We have booked a trip through the school for our son. There are 23 children going and we have been paying for this trip since early in the year (monthly amounts). We recently found out that the school has changed the location and the duration of the trip without consulting us. It is now 3 days instead of 7 and is not offering the same activities that were agreed. We have been offered a refund for the difference but we are extremely unhappy about the change. Have the school done anything unlawful?? I was led to believe we had entered into an agreement with the school when we signed up for the trip and started paying. The original 7 day venue is still available, but the school want to save the money on the transport and take the children over a weekend instead of for a week
Submitted: 2 years ago.
Category: Law
Expert:  Alice H replied 2 years ago.
My name is***** and I'm happy to help with your question today. I need to ask you some preliminary questions to be able to help you.
Did you sign a contract with terms and conditions about cancellations, change of venue etc?

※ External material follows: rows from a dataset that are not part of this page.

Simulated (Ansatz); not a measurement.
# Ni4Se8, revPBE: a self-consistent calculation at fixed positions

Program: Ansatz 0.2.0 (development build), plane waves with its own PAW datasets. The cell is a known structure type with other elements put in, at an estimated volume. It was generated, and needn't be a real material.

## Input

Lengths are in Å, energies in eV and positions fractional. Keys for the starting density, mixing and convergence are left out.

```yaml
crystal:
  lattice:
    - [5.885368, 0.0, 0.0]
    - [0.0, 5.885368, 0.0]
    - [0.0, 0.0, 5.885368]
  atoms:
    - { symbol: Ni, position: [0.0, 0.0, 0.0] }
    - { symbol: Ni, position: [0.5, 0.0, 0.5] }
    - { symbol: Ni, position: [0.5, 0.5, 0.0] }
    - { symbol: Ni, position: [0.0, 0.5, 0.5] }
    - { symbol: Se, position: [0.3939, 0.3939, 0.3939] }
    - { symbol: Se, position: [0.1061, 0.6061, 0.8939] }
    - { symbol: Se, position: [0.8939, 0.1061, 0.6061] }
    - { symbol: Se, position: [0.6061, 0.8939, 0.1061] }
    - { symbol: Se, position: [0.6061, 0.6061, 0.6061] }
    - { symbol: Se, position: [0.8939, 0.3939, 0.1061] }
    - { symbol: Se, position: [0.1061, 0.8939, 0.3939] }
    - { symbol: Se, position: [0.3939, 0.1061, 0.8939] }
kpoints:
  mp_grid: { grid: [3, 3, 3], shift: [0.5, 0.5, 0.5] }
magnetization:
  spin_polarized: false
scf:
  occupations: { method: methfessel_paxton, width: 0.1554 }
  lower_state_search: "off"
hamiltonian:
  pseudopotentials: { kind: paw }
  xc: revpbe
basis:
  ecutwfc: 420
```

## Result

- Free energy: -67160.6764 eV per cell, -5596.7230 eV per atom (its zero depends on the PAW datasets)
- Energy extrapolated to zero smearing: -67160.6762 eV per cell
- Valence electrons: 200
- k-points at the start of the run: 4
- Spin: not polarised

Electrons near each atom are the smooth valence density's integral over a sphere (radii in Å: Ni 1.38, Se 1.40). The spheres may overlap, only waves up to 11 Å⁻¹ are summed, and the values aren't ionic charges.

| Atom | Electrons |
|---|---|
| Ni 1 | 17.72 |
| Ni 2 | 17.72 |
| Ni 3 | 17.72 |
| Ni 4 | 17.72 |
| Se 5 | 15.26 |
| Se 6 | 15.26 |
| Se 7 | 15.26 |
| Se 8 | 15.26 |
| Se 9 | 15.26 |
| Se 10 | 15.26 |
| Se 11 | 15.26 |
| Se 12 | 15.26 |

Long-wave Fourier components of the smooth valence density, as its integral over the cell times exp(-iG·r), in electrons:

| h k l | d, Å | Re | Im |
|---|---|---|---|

Customer: replied 2 years ago.

No, we signed a form stating we were happy for our son to go on the advertised trip and we agreed to pay the monthly figures requested. There was no information given about terms and conditions or what would happen if a change of venue was arranged. We have had 3 previous children all go on this annual field trip to the original venue. We had no reason to think anything would change this year

Expert:  Alice H replied 2 years ago.
In legal terms you may well be able to establish that a contract exists and the school is in breach of f that contract. Some simple elements need to be proven: offer of a trip, acceptance by you and payment. But one further fundamental element also needs to be established which may be lacking here, namely that the school intended this to be a legally binding agreement. Unless you can prove this important element then you will not have a claim of any kind. The school will undoubtedly argue that this is a trip for children and not intended to be a legally binding agreement. Also if you were able to sue the school for breaking their agreement it may open up claims by other parents which as a matter of public policy simply will not happen. A court will also be reluctant to find against a school whose response maybe not to run this kind of trip in future if they end up being sued for changes. So, to answer your question, the school may well be at fault but I think it will be difficult to take legal action. Apart from anything else the cost of pursuing any kind of action will far outweigh the benefit. A complaint is probably the best way forward.